1932 14th Ave.
Vero Beach FL USA
Where is it?

If you try to go it alone, do the following: The dining room is split into two distinct sections. When you enter, you will find yourself at the back of the right dining room. Head to the middle of that and look for a small hallway opening to your left (a kitchen station will be on the right, which will help you find this hallway; the hallway itself has several racks of wine in it).
Once there, turn left down that hallway -- this narrow passageway leads to the restaurant's other dining room.
Halfway through is a unisex bathroom. There is another bathroom at the head of the hallway, at the point where you turn into the hallway from the right dining room -- this is the bathroom visited for this review.
What's it like?

From the outside, it looks like a typical neighborhood joint. The front windows are covered up so you can't really see inside and the glass is covered in a variety of words, hinting towards the comfort foods prepared inside ("pasta," "calzones," etc.).
Inside, the vibe takes a decidedly hipper turn. The dining room is filled with large tables, low lighting, red walls and loud conversation. It's a hectic scenario to step into, especially from the quiet street outside, but it's a fun place nonetheless. Waiters jet to and fro, people make toasts and swallow food. It's a scene that's also a comfort spot, if that makes any sense.


The bathroom is a far cry from that, however. The single unit facility I visited was a narrow chamber and very long. The toilet sat in the far back corner, the sink in the middle, a urinal just beyond that, a trash can and paper towels in the front corner, behind the door. It's right at the base of that noisy, busy corridor, so you hear a lot of that while inside, which takes the privacy factor down a good notch.

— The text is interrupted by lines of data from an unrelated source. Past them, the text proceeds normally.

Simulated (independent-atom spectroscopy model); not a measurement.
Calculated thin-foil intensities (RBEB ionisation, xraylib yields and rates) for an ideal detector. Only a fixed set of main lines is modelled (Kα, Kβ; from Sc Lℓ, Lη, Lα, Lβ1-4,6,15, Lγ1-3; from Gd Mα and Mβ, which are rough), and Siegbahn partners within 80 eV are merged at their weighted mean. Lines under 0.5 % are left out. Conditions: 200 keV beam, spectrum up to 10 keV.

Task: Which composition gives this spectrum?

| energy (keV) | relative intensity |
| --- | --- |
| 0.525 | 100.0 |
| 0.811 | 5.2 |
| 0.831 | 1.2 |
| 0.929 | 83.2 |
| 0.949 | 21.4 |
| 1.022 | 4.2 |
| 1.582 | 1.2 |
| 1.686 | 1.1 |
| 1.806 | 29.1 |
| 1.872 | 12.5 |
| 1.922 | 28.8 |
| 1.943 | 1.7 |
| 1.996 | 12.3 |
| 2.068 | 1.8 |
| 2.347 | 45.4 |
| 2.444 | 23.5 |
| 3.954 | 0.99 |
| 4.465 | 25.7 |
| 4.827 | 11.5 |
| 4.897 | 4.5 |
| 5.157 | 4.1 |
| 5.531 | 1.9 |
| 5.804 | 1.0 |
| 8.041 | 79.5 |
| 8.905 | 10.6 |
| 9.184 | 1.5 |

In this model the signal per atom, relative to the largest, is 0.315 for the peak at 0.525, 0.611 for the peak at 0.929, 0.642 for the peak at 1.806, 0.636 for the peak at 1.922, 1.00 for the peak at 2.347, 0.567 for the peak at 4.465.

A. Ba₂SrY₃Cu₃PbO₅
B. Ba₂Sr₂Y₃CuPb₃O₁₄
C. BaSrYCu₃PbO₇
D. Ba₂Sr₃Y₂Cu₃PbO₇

The walls are bare, except for a lone thickly framed stretch mirror hanging above the toilet and sink station. Of course, since the paper towels are on the opposite end of the room from the sink, getting to them is a bit of a stretch -- literally. To be honest, it's one of the worst placements I've seen of paper towel dispensers since my experiences at Bloomingdale's Orlando, which chose to put the towel dispenser in its handicap stall as far away as possible from the stall's sink.

The toilet, urinal and sink are your standard white porcelain variety. The toilet seat is particularly strange as it has a plastic hair growing out of the bottom of it, which kind of pokes out at you when you've raised the seat to pee. Very unique -- most unique (unintentionally so) toilet seat I've seen since my trip to Thai Singha, to be honest.

But at the same time, I couldn't help but be disappointed. The dining room is such a fun, boisterous environment, you kind of hope the bathroom here would follow suit -- be more like Greens and Grille, if you will, than the Ravenous Pig. The possibilities are there but the execution isn't.
Marks of out 10:
6. Really a 5, but I like the rest of the place so much that I have to give it a little more love.
Comments to the Management:
The rest of your restaurant shows lots of inspiration and personality, so why not include those same elements in your bathroom? Make it as much fun as your dining room. Add some fun decor, pipe in some music (so the outside noise isn't as detectable) -- do something other than the bare minimum. Also, it wouldn't hurt if you increased the lighting some. And moved the paper towels closer to the sink. And perhaps cut that plastic thread coming up from the bottom of the toilet seat -- it creeped me out some.